Organising another trip to the Gold Coast bought back memories of a beautiful, curvaceous English rose in a white bikini back, and the shared joy of watching a whale of a performance and a conversation about possibilities. A trip to Mangoland always makes the Mexican winter more bearable, and with the wonderful DLP to share the adventures as they come, I know I'll have a great time. I hope I am never too old to appreciate all women and how incredible they are, and look - white bikini or no white bikini. But I do wonder if she was able to unpack it permanently in this land of her dreams.

Tuesday, 2 April 2013

Contrast in the Garden

A Blue Room Book Review - Sincerely – Women of Letters – Marieke Hardy and Michaela McGuire (ed)

The title's a bit of a misnomer, as there are blokes in there too, and this, the second volume is an improvement on tome one. That is no mean feat as it was pretty impressive too. As with the original our editors allocate prominent Australians topics to address in letter form.

I had two complaints about the last time around and one of those, whether intentionally or not, has been addressed. There was a marked reduction in 'f-bombs' – only a few chose to sully an otherwise fine contribution with an injudicious over use of them – I have no problems with a judicious sprinkling. This, in my view, resulted in the collection being 'softer' – the letters were seemingly more heartfelt, even quite poignant in some cases. This time there wasn't so much stretching to be 'edgy', to confront, as in the original volume.

There were some special pieces here – I can think of only one effort I moved on from unfinished. Clever was Kristina Olsen's paean to the alphabet, and the same could be said for the way George Negus twisted his prose ode to 'the woman who changed is life'. Being a fan of the Go-Betweens, I was moved by Joe Laffer's epistle of tribute to the late, great Grant McLennan. From what I've already discerned about Joe, as well as a terrific singer, he is a young man of definite substance. His piece on the writer of 'Cattle and Cane' and other classics only reinforces that notion.

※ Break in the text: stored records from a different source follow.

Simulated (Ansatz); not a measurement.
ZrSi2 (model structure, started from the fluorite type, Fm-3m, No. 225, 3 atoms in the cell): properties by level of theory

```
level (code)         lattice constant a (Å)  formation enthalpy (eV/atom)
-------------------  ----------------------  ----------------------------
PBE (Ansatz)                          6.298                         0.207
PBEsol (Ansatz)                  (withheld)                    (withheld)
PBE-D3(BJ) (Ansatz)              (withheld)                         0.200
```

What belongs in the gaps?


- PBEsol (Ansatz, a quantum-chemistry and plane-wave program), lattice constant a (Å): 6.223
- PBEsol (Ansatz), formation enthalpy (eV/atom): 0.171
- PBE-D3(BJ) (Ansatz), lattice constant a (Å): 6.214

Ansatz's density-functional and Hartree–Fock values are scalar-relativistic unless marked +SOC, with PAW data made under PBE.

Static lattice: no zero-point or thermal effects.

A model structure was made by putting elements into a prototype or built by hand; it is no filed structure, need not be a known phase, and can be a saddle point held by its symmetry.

Julian Burnside's 'Dear Jenny', a tale of how his mother-in-law helped shaped the author's activism, also demonstrates how the meanspiritness of the Howard years has diminished the traditional Aussie axiom of a 'fair go' for all. It is yet to be revitalised by any current political leader. Did a Tracey Lehman cause Adam Elliot's sexual proclivity? In his letter the Oscar winner presents a convincing case that this may well be the case. The cruel streak of the ilk of that little miss in the playground, something I unfortunately witnessed many times over the course of my forty years' teaching, is a feature of my former calling I do not miss. Kamahl's undying love for his Sahodra is sweetly presented, as is Justin Heazleward's love for his Tasmanian nan. Deborah Conway’s description of  busy family activity is suffused with gentle humour, particularly when a most personable canine is added to give life some extra lustre of sorts. Emily Maguire's contribution is something I could have well used in my teaching days to counter the Tracey Lehmans I came across, for she was, according to her letter, inclined to behave deplorably towards her peers as well. The wonderful Samantha Lane, one of my favourite 'Agony Aunts', reminded us all just how important the right natural body smell is to relationships. Whaaaaaaaaaaaaaaaat you may exclaim! Read it, and see what she means.
For various reasons the above were the standouts for me, but truly there was hardly a dud. And the other complaint not addressed? Still there was the constant fumbling in the back pages that I had to engage in to get a handle on those personages whose contribution to our Australia I was not familiar with – so much simpler to give the potted biographies immediately after their wordsmithery, surely!!!!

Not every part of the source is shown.